Grant Awards
Barbara Boone: Coordination of regional family-community engagement network: IDEA parent, community, and educator collaboration FY 23 $145,000
Martha Belury: Walnuts, the Gut-Brain Axis and Cognitive Function $294,000
Hadley Bachman: SPDG – Family Educator Collaboration Through a Multi-Tiered Approach $50,000
The Ohio Department of Education’s State Personnel Development Grant project provides resources and professional development for improving early language and literacy outcomes for all students, including those with disabilities, English learners, and other at-risk learners. With this project, and in close coordination and integration with Ohio’s State Systemic Improvement Plan, the Ohio Department of Education and state partners will develop and implement a statewide capacity-building model to embed multi-tiered systems of support and transition planning as integral components of districtwide continuous improvement. Collectively, these efforts will build capacity at the state, regional, district, and building levels to support language and literacy learning for all students.

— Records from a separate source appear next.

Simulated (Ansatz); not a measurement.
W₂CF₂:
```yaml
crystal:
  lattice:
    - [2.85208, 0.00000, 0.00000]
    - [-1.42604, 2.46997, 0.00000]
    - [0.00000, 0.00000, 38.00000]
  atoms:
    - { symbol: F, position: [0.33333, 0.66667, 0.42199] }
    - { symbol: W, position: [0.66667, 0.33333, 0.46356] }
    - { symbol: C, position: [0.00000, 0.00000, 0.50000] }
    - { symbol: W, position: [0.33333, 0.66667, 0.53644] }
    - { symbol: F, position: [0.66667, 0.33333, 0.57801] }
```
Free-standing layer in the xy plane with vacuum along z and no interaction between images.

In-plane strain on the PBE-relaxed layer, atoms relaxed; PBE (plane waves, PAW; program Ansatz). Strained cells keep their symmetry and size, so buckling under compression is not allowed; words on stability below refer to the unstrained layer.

Kenneth Steinman: OCTF Regional Prevention Coordinator – Central (SFY23) $38,535
Kelly Purtell: Children’s Early Educational Experiences and their Social and Behavioral Development $146,199
Fostering children’s social and behavioral skills in the early childhood years has the potential to create long-term benefits for individuals and society at large. Understanding how early educational settings help to promote them is still unclear. This study will use three large, national datasets to examine how preschool and kindergarten environments, and the alignment across them, shape young children’s social and behavioral development.
Rebecca Dore: Characteristics of media use and linguistic trajectories during early childhood $650,000
This study will follow children from age 3 to 5 and examine their media use and language skills. Beyond how much media children use overall, data collection will include information about how much children use media with adults, how much children use interactive (apps/games) vs. noninteractive (TV/video) media, and how much children use educational media. These factors may influence the impact of media use on language development. A wide range of data sources will be used to capture a nuanced view of children’s media use. Further, information will be collected about a host of covariates that are likely to be linked to both media use and language development. This will allow for the identification of the unique relation between media use and children’s language development during this crucial time frame.